Frank Hynes started as a teenage turnkey at the Atlanta drunk tank and ended up becoming worldwide director of security at Coca Cola.
Friends and family members describe an enthusiastic, competitive fellow with 11 siblings who strove to excel at all he did, whether it was making 37 tackles in a game as a 160-pound middle linebacker at Marist, becoming the youngest lieutenant in the history of Atlanta police or coming off midnight duty to walk across the street to class at Georgia State University.
“He’d go to class in his police uniform,” said his older brother, David. “I always accused him of trying to intimidate his professors.”
Hynes died June 23 of acute myeloid leukemia at his home in Gainesville. He was 68.
Brian Hitt, a retired federal law enforcement agent, met Hynes in college and later on the Atlanta force.
Early on, a captain told the two, “To do this job well, you need two bones, a backbone and a funny bone. Never lose them and you’ll go far.”
“Frank never lost either,” Hitt said.
Hynes was an early member of the Georgia Organized Crime Prevention Council, a collective that pulled together teams from metro police departments to share information. Hitt said officers from other departments were wary of the arrangement at first but warmed up once Hynes started giving them valuable tips that helped in their own cases.
This was the early 1970s before technology was widespread, so the young Hynes worked the phones and tracked down criminals and experts to create information networks.
Back then, Atlanta was growing and some Mafia chieftains from the North saw opportunity in the South and invested in nightclubs. Hitt said the task force’s work helped close at least two such operations.
Hynes’ effort led to his promotion to lieutenant. But there was a problem: He was too young.
“They had to pass a city ordinance because he was promoted before his 25th birthday,” Hitt said. “Frank was very innovative and threatening to some people because he came up so fast. He had vision.”
In 1974, Hynes was the police liaison with the FBI when Atlanta Constitution editor Reg Murphy was kidnapped. Murphy was freed after a couple of days, and the FBI agent in charge liked Hynes’ work ethic so much he asked the officer to come along with him to Coca-Cola to work security.
Years later, while working a case for Coke in Venezuela, Hynes fell through the roof of a building and landed on a cement pad 50 feet below, breaking numerous bones, rupturing his spleen and puncturing his lungs. He was plagued by health problems the rest of his life. Still, he rose to head security at Coke, Hitt said, before retiring and going out on his own.
Later in life, he was active with the Lake Lanier Rowing Club.
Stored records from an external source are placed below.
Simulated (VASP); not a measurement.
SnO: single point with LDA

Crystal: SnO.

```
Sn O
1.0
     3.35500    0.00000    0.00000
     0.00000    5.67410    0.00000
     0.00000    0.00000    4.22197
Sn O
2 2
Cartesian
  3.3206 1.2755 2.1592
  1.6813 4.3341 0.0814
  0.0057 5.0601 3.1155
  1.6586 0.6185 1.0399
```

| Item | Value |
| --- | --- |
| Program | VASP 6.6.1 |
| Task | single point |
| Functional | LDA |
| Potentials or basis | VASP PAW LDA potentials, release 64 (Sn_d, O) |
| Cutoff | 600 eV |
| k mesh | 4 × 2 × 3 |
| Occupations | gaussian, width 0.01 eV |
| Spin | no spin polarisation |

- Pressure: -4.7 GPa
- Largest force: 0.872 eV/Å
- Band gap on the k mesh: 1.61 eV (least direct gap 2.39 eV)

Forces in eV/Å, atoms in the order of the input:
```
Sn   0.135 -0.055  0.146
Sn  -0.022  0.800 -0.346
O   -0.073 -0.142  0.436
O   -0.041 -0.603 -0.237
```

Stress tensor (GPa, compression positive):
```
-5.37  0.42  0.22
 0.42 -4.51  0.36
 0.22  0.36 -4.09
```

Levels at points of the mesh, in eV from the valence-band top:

Hynes is survived by his, wife, Ann Marie Hynes, of Gainesville; son Matt of Colorado; daughters E. Ansley Hynes-Michaud and Audrey Kilinski of Atlanta; four grandchildren; brother David of Marietta; sister Catherine Hynes of Atlanta; twin sister Frances Reifler of Winston-Salem, N.C.; sister Helen Pharr of Atlanta; brother Paul of Atlanta; sister Laura Hynes Keller of New York; brother Joe of Atlanta and sister Julie Lococo of Atlanta.